Search code examples
pythonpostgresqlsqlalchemysubquerycalculated-columns

Calculated boolean column showing if column is newest


I have a table with a structure that more or less (I've simplified it for the question) looks like the following:

id (P.K.) creation_ts some_field
1 2021-08-19 foo
2 2021-08-18 foo
3 2021-08-17 foo
4 NULL bar
5 2021-01-01 bar
6 2021-01-02 bar

And I'm trying build a query to show a calculated column that per each row with the same value for "some_field" (erm... grouped by the value of "some_field" if you may?) would add an extra column is_newest showing which row is the newest.

id (P.K.) creation_ts some_field is_newest
1 2021-08-19 foo TRUE
2 2021-08-18 foo FALSE
3 2021-08-17 foo FALSE
4 NULL bar FALSE
5 2021-01-01 bar FALSE
6 2021-01-02 bar TRUE

The intention of this is to create a SqlAlchemy Hybrid property so we could quickly query things like "get me the newest record WHERE some_field = 'foo'"

I imagine this must be some kind of CASE statement (at least that's what I gather from this other S.O. answer, which looks pretty promising) but the best thing I can come with is something like:

    @is_newest.expression
    def is_newest(cls):
        subq = sa.sql.exists().where(
            sa.and_(
                cls.id != cls.id,
                cls.some_field == cls.some_field,
                # Dirty trick: If there aren't newer records than this one,
                # then this must be the newest
                cls.creation_ts > cls.creation_ts,
            )
        )
        return sa.case([(subq, False)], else_=True).label("is_newest")

but no: that seems pretty wrong to me (and it isn't working, since some unit tests are failing), because it produces a query like...

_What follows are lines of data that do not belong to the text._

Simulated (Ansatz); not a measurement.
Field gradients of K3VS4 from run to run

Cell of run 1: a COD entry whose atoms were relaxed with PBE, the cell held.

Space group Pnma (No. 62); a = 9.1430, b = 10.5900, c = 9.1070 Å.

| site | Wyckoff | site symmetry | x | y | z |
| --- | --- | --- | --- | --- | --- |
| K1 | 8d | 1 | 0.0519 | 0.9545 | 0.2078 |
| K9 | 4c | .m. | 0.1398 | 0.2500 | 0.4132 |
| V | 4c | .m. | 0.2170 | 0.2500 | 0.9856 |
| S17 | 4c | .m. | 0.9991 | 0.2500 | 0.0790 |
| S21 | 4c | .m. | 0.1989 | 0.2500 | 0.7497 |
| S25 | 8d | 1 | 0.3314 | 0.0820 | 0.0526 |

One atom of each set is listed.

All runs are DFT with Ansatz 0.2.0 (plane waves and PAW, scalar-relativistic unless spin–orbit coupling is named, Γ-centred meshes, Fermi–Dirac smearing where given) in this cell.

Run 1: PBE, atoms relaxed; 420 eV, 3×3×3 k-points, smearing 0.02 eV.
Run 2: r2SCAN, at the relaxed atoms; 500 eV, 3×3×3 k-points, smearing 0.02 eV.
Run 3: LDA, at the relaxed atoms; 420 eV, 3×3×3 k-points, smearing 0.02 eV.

SELECT table.id, table.creation_ts, table.some_field
 FROM table WHERE 
  CASE WHEN (EXISTS (
    SELECT * FROM table WHERE 
       table.id != table.id 
       AND table.some_field = table.some_field
       AND table.creation_ts > table.creation_ts)
    ) THEN False 
    ELSE True END IS true 
AND table.some_field = 'foo'

... which doesn't look right. Though to be honest, I'm not very sure what would "look right" (I'm quite a newbie with Postgres)

Any hint would be appreciated. Thank you in advance


Solution

  • You may use this window function query as native:

    select the_table.*, 
     coalesce(creation_ts = max(creation_ts) over (partition by some_field), false) is_newest
    from the_table;
    

    or (better) make a view out of it and then use the view instead of the table. Result:

    id|creation_ts|some_field|is_newest|
    --+-----------+----------+---------+
     1|2021-08-19 |foo       |true     |
     2|2021-08-18 |foo       |false    |
     3|2021-08-17 |foo       |false    |
     4|           |bar       |false    |
     5|2021-01-01 |bar       |false    |
     6|2021-01-02 |bar       |true     |
    

    Edit
    Added coalesce to is_newest expression.